In 1953 Little, Brown, and company published The Golden Summer by
Daniel Nathan, birth-name of Frederic Dannay, half of Ellery Queen. Dannay
refused to use his celebrity, and this kind of remake of Tom Sawyer had no
success at all.
Many details show that this book is much more than mere childhood
recollections. Above all there is the fact that Dannay published extracts of
his ‘worseseller’ in EQMM three years after its issue, still keeping the secret
about who was really Daniel Nathan: there are some strange changes in these
extracts, which seem quite unneeded, unless Danny’s memory had improved
meanwhile.
The reading of the book after the extracts allowed me to notice a
complete rehandling of the numerical data in The Boy and the Book. Then
I came to study the whole numerical data of the book, first those concerning
money, Danny’s keyword. The whole summer is a succession of tricks to try to
get money, and of awful grieves each time Danny looses a coin of his treasure.
All these monetary operations are carefully noted in Danny’s pocketbook,
all but last one, the benefit of the Lollapaloosa Bi-Plane Company. President
Danny has a great idea to “manufacture” bicycles, one for him, two for his
associates Chad and Sart, and then the Company sells bicycles to the boys
around at the attractive price of 15 cents. The operation is limited in time,
and after 19 customers at .15 Danny makes an auction for the three last
bicycles, and gets .28, .24, and .17.
The story ends with Danny stopped in adding up these numbers when his
mother calls him for dinner. If there is no problem to achieve the operation
and get $3.54, we will not know which share comes to Danny, as there was considerable
wrangling as to the proper ratio of apportionment between a President and his
two Vice-Presidents.
Unless it was another challenge to the reader?
Seeing that the conclusion of the book gives Danny’s total profit for
the golden summer, $4.73, I wondered if it might be the missing clue. I
collected all the other data to try to restore the profit as it would have been
before the last episode and found $3.50. As this episode begins with a bet of 5
cents lost by Danny, its payment being delayed until the sharing of the
benefit, it would mean than Danny’s share of $3.54 is $1.28, each one of his
partners getting $1.13.
Can that make sense? It seems there’s an obvious solution. Danny
couldn’t ask money from his partners for their two bicycles, but then he
succeeded in convincing them they owed him their parts, a third of 15 cents, just
an easy-to-pay nickel for a beautiful bike, actually the fairest deal apart
from an equal sharing. There are several ways to consider the preceding
argumentation and the sharing itself, but the result would always be $1.28 for
Danny, $1.23 after the payment of the bet, and $3.50 + $1.23 = $4.73.

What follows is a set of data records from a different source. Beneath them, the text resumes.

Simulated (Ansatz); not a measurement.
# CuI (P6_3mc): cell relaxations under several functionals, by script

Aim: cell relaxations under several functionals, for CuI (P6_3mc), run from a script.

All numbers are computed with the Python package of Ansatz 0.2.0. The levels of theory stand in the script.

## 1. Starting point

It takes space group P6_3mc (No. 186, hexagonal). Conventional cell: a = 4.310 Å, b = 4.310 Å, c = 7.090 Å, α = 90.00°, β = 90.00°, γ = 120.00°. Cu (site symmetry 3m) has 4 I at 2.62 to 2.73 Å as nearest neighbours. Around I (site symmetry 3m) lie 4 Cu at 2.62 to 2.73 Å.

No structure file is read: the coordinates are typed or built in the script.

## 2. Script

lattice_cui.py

This shows the money data can constitute a deeply planned whole, but
there are other clues. For example the end of last episode shows Danny having
written on his pocket book the last 4 of the benefit $3.54, so the reader has
to complete the adding up with a $3.5(0), which is strikingly the sum he would
find having the curiosity to calculate the profit of all precedent episodes. As
the selling price of The Golden Summer was too $3.50 - it’s a bit more
expensive now -, it may be an intended self-reference, as other details. So the
19 customers at .15 might allude to this summer 1915, as the two pages of the
table of contents dividing the 34 sections of the book in 19 and 15.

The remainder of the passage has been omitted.